Data Lake Benefits: Gimme Some Ratings

I rely on scores and quick summaries more than I should.  If it’s the Gartner Magic Quadrant, I immediately look to the upper-right-most dots and likely will not read anything from the report’s methodology and only skim the narrative analysis.  If I am buying a washer, I just want to buy the full Consumer Report Harvey Ball model.  If I am selecting a movie to stream, all I need to know is the Tomatometer rating.  My list of short-attention-span-sins is long.  It would probably tax your reading patience and certainly is beyond my writing fortitude.

We are going to be writing a lot about Data Lakes.  For now though, let’s just quickly riff through some of the purported benefits of a Data Lake architecture.  If these benefits appeal to you, it may be worth learning more about the subject.  I am also including a score, from 1-5 in increasing attention urgency.  If you would like to review the methodology used in developing this score, or the associated narrative discussion please feel to contact me.

Benefit One – You can collect data from multiple sources and store easily store it.

Amazon S3

You are about to see a very low attention urgency score.  This is NOT because this is an unimportant benefit.  It is.  We just believe that you should be open to a simple solution for this one.  Make your Data Lake Amazon Simple Storage Service (Amazon S3).  For the past few years you have been urged to create an HDFS Data Lake.   We are telling you that there may well be a role for Hadoop or Spark clusters, but first, just get your data in to Amazon S3.  Say it: “My Data Lake is Amazon S3.” Attention Urgency Score: 1.

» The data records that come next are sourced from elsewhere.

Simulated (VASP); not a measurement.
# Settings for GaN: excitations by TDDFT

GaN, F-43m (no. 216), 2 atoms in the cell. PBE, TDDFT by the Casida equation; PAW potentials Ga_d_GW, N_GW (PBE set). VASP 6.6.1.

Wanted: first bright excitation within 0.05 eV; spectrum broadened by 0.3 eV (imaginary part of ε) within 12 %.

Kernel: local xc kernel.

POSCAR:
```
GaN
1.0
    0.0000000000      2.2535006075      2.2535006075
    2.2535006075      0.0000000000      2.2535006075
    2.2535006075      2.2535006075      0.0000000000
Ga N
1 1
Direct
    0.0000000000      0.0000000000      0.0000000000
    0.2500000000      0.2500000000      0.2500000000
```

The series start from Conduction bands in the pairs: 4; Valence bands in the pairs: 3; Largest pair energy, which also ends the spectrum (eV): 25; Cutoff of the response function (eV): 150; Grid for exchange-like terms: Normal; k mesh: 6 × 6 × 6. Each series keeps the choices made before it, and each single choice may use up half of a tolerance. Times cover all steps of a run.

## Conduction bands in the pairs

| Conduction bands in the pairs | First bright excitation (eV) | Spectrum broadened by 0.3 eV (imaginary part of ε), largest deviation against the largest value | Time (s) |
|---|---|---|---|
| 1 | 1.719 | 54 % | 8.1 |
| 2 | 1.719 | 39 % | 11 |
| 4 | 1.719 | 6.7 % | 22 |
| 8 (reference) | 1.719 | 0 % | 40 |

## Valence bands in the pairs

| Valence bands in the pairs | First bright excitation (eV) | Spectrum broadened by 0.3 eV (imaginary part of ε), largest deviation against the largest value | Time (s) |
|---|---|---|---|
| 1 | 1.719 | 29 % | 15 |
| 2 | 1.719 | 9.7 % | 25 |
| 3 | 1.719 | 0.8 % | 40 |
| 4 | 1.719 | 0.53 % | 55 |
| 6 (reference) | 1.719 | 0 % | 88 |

Narrative Discussion Avoidance:  How you ingest your data in to an Amazon S3 Data Lake is a very important subject.  We are arbitrarily and summarily not addressing the topic at this time.  Our hunch is that you should set up a scalable, secure and reliable method that supports batch ingestion of flat files and higher velocity streaming.  Your ingestion approach probably does not need to be state-of-the-art for petabyte dumps or massive velocity real-time cyber security feeds.  Emerging from this edge case dust, there should however, be a straightforward and reliable ingestion approach that suits 90% of your expected experience.